Docker Volumes

Ridwan Shariffdeen
Docker Captain
Published in
4 min readJan 8, 2017

So far the most complicated concept to understand with the over-whelming number of terminology docker introduces, is docker volume. Traditionally a volume is a logical drive which is a storage area accessible within a file system and typically resident in a partition of a hard disk. In this article, I will be explaining the docker concept of volumes and how it is useful to persist data in your containers.

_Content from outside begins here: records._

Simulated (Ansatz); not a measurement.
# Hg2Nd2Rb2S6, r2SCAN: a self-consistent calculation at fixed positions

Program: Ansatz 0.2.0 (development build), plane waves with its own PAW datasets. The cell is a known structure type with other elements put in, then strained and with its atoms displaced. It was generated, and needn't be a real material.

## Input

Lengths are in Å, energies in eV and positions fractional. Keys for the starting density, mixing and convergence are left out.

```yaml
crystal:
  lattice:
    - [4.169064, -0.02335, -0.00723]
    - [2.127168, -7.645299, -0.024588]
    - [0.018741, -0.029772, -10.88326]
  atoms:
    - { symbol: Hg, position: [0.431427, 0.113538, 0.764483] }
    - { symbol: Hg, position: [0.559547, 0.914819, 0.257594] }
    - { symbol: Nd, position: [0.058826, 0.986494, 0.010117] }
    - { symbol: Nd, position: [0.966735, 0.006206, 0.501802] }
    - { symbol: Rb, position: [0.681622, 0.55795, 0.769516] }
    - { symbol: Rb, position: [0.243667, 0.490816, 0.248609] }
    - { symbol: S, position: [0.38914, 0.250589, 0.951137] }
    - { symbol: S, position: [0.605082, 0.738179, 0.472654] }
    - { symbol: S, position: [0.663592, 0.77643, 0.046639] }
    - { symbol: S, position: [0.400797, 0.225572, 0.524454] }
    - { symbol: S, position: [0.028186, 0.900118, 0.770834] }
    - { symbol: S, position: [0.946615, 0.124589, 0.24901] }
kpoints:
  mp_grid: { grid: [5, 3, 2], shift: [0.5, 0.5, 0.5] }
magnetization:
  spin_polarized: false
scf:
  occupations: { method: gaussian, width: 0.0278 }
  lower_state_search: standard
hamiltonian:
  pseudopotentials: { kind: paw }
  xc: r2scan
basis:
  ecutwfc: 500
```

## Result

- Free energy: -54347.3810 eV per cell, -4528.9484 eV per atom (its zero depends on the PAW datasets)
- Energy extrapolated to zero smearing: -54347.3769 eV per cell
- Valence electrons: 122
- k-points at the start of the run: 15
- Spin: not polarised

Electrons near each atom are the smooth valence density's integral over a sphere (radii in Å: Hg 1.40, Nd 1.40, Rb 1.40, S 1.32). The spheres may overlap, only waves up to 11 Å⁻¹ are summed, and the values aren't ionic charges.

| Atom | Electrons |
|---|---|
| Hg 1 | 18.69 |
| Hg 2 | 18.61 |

First, lets take a look at how docker works, in my previous articles I explained the high-level technology of Docker and the primary concepts of Docker which defines the rest of the terminology. Docker images are the base of everything and it’s a stack of read-only layers where in each layer a Docker command is recorded. When we start a container from such a image, Docker engine takes the read-only stack of layers and add a read-write layer on top of it where the changes are applied. It also make sure that the changes in read-write layer hides the underlying original file in the read-only layer. As usual Docker has a name for this technology too, Union File System; combination of read-only layers with a read-write layer on top.

Within the Union File System, Docker came up with the concept called volumes, which enabled us to persist data and share between containers. They are foreign objects out of the Union File System which can be mounted with either read-only or read-write permissions.

Docker volume can be looked at in many ways, the primary way to categorize volumes are

  • Data Volume
  • Data Volume Container.

There are three main use cases for Docker data volumes

  1. To keep data around when a container is removed
  2. To share data between the host filesystem and the Docker container
  3. To share data with other Docker containers

Let’s take a look how we can make use of volumes to persist data. The easiest way to achieve this is to create volumes from the host machine. To demonstrate the idea, I will be using Ubuntu:14.04 image. Let’s spin up a container and list the directory in /var

docker run Ubuntu:14.04 ls /var
Content inside /var of the container

Now lets, mount a directory in our host system to /var and run the same command as above. I created a sample directory with a hello.txt document inside it to demonstrate the example.

$docker run  -v ~/sample:/var ubuntu:14.04 ls /varhello.txt

As you can see the content inside the /var directory of the container we ran is the same as the content in the new directory we created. This way anything the container writes to the /var directory will be persisted as long as the content exist in ~/sample directory we mounted on. Additionally we can specify if the volume in read-only or read-write mode to prevent unwanted modifications.

This is very useful to modify configuration files, data files and installation files inside containers which needs instant updates and dynamically loaded into the container. As we know contents inside docker container is the same as instantiated from the image. This way we can freeze the programs we don’t want to be modified later by the user and allow only certain programs to be altered at run-time.

Now, let’s have a look at the more complex idea of docker volumes using another container. Yeah! that’s right, we can use a container as a shared medium between multiple containers without running any program on top of it. As I explained in my previous articles, a container would be live only as long as the primary/initial program (PID 1) is running. Since data containers doesn’t require any program, it will not be live, but will get the job done. How to build a good data container is a question that is repeatedly asked in the docker community. The main objective of a data container is to store data and only that. It shouldn’t run any application, it should be small and simple that would not cause problems at the production level which would be hard to troubleshoot.

Let’s have a look how we can make use of a data container, on a docker eco-system. For this example, I will be using the BusyBox image (BusyBox is a very good ingredient to craft space-efficient distributions) which is most light-weight container. First, we spin up a data container with a directory named foo

docker run -v /foo --name data-container busybox

Now lets spin up a Ubuntu container and create a file named bar.txt inside /foo directory which is mounted in data-container volume.

docker run --volumes-from data-container ubuntu:14.04 touch /foo/bar.txt

Finally, lets spin up another container with data-container volume so we can list the content of /foo directory. Remember original Ubuntu container doesn’t have a directory named /foo and the busy box didn’t have a bar.txt file in it.

docker run --rm --volumes-from data-container ubuntu:14.04 ls /foo

You will see the output of /foo directory with a file named bar.txt which we created earlier using Ubuntu container. So, the idea is very simple we can use multiple containers but one container to share data between them. This comes pretty handy when you need to backup data and remove the tedious task of running multiple commands in all your containers. Using docker commands like export and import we can create backups of the data-container and migrate to different servers easily. More on the application later. For now, my intention was to give you an idea of what docker volume is and how we can leverage the benefit of it.

--

--